Hi Silver,
I think if you see it as abusive, then it's something for her to look closer at. It's important that you don't get invalidated. Maybe by looking closer at how you're feeling and validating you, it might also help her examine some of the abuse she went through as a child and validate her own experiences, and find common ground and compassion for both experiences. Is the childhood abuse something she's been exploring?
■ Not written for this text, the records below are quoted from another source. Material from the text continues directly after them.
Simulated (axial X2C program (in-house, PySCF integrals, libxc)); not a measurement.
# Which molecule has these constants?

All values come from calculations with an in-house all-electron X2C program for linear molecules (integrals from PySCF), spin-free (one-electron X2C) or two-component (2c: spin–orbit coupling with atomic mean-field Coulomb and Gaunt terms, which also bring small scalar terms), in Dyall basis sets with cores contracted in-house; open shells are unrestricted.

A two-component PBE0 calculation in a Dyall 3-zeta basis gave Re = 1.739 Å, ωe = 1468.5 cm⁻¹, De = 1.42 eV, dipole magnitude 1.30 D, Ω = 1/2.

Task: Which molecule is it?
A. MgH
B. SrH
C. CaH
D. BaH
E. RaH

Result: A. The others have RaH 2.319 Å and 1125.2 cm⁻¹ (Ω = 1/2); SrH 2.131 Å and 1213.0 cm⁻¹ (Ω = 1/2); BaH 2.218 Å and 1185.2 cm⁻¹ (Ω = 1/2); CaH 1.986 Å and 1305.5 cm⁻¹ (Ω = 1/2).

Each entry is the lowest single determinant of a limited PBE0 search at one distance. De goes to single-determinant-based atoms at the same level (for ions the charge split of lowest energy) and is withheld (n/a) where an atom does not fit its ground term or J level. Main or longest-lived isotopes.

I completely agree with you that it is something that needs to be looked at. Continually, actually. My wife has addressed many of the things she went through during her childhood in IC, and through her own personal research and reading. I'm probably not going to talk about it too much more here, because she is a member here. I don't want her to feel uncomfortable if she does decide to come back here and read/post some more. One thing I will say is that she has been working very hard the last several weeks on her anger management, and not "blowing up". She has made noteworthy improvements, and I'm actually really proud of her for this, because I can see that it is a struggle for her, and I can see that she is making some very visible changes.
How was your vacation? Hope you all had a good time!
The vacation was fantastic, thanks! We stayed local, so I guess it was more of a "staycation"? Got a lot of stuff done around the house, caught up on some much needed sleep, and had a few fun family outings. It was really refreshing for all of us.
About three days ago, my H said nasty/scary things late at night again. I told him that if he's really sorry about doing it (he apologizes the next morning and then does it again a day later), then don't do it for a week. He hasn't done it in three days so far. But there have been other things happening, and everything else caught up - feeling very depressed right now. Going to "think my way out of it" later, but for right now, just trying to accept it. Using those fabulous DBT skills.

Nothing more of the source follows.